CUDA sample about bandwithTest

I have a question regarding to memory throughput of the Xavier AGX.
Xavier is in the highest performance mode (nvpmodel –m 0 jetson_clocks)
CUDA sample
/usr/local/cuda-10.2/samples/1_Utilities/bandwithTest/

In the specs it is written that the Xavier peek memory throughput is 137 GB/s and device memory, host memory, and unified memory are allocated on the same physical SoC DRAM.

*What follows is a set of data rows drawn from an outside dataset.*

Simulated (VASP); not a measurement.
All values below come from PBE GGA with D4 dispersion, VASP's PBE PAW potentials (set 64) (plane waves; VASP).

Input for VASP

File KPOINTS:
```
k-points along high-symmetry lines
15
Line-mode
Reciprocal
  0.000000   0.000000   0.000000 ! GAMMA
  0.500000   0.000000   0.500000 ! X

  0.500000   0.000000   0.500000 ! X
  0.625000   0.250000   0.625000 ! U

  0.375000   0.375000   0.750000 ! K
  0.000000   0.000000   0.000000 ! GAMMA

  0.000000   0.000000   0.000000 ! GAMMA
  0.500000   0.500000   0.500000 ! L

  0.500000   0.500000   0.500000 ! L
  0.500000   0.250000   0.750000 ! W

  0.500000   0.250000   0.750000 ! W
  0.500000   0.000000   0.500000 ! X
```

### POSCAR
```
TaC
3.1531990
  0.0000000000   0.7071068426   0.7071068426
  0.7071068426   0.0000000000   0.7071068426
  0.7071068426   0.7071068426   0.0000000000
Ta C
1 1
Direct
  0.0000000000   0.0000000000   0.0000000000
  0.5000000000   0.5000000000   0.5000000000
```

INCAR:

Why is the bandwidth from device to host(host to device)only 30% of the standard value?

Device 0: Xavier
Quick Mode

Host to Device Bandwidth, 1 Device(s)
PINNED Memory Transfers
Transfer Size (Bytes) Bandwidth(GB/s)
32000000 37.5

Device to Host Bandwidth, 1 Device(s)
PINNED Memory Transfers
Transfer Size (Bytes) Bandwidth(GB/s)
32000000 37.3

Device to Device Bandwidth, 1 Device(s)
PINNED Memory Transfers
Transfer Size (Bytes) Bandwidth(GB/s)
32000000 108.1

Result = PASS

Hello

The peak memory is shared between all engines on the chip. and there is some firmware that limits how much each chip can take. Also peak memory is just bus width * memory clock frequency and it is not always attainable in practice.